Suominen - Margins are catching up in H2
Suominen’s pricing will need to catch up some more in H2
Suominen’s Q2 revenue grew 4% y/y to EUR 118m, compared to the EUR 116m/118m Evli/cons. estimates. Americas’ EUR 64m top line was soft relative to our estimate despite the EUR 8m FX tailwind, however Europe continued to grow at a 16% y/y pace. We note neither Europe nor Brazil have seen inventory-related demand issues like the US. Group sales volumes improved just a bit q/q, in both Americas and Europe, but remained below the level seen a year ago as US customers still suffered from high inventories which have been blocking up the retail channel. The problem arose last summer and Suominen’s customers expected earlier inventories to have melted by the middle of this year. The problem has since eased somewhat, although not as fast as was expected. Sales prices continued to follow raw materials but not enough to fully compensate for the cost inflation, which resumed at a high single-digit q/q level in Q2. EBITDA thus fell to EUR 1.9m vs the EUR 7.0m/6.7m Evli/cons. estimates. Raw materials prices may now be stabilizing, however energy prices, especially in Italy, will continue to climb in H2.
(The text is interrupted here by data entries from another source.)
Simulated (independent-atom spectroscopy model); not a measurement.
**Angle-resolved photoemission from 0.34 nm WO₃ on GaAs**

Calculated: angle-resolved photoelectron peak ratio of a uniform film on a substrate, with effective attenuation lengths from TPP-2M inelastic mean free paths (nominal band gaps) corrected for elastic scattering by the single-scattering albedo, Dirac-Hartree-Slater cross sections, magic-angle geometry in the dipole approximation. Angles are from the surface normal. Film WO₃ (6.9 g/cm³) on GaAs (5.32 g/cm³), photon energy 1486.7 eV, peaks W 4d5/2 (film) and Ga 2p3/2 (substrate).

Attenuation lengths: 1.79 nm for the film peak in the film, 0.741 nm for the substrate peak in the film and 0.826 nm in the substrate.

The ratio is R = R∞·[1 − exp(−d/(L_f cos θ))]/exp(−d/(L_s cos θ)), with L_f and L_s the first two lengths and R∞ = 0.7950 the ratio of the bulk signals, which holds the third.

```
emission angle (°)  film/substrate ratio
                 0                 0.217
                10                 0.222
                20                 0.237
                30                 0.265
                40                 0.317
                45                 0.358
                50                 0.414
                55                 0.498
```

Volumes are growing, yet cost inflation remains a nuisance
Q3 will mark an improvement thanks to growing volumes, as seen already in July, and higher prices as they continue to catch up with raw material inflation. Moist toilet tissue volumes are set to rise over the course of H2 thanks to US production line conversions, while Suominen has recently completed incremental investments in Italy and announced a EUR 6m production line upgrade in Finland. We do not hence view capacity utilization levels a pressing risk, however cost inflation remains an acute issue. We make some upward revisions to our H2 revenue estimates, but we revise our Q3 EBITDA estimate to EUR 7.4m (prev. EUR 10.8m). We see H2’22 EBITDA at EUR 20.5m.
Multiples aren’t demanding in the light of H2 improvement
We estimate a marked improvement for H2, although the level is still quite modest. Suominen is valued 4x EV/EBITDA and 7x EV/EBIT on our FY ’23 estimates, which aren’t very high levels on moderate estimates. We retain our EUR 3.5 TP and BUY rating.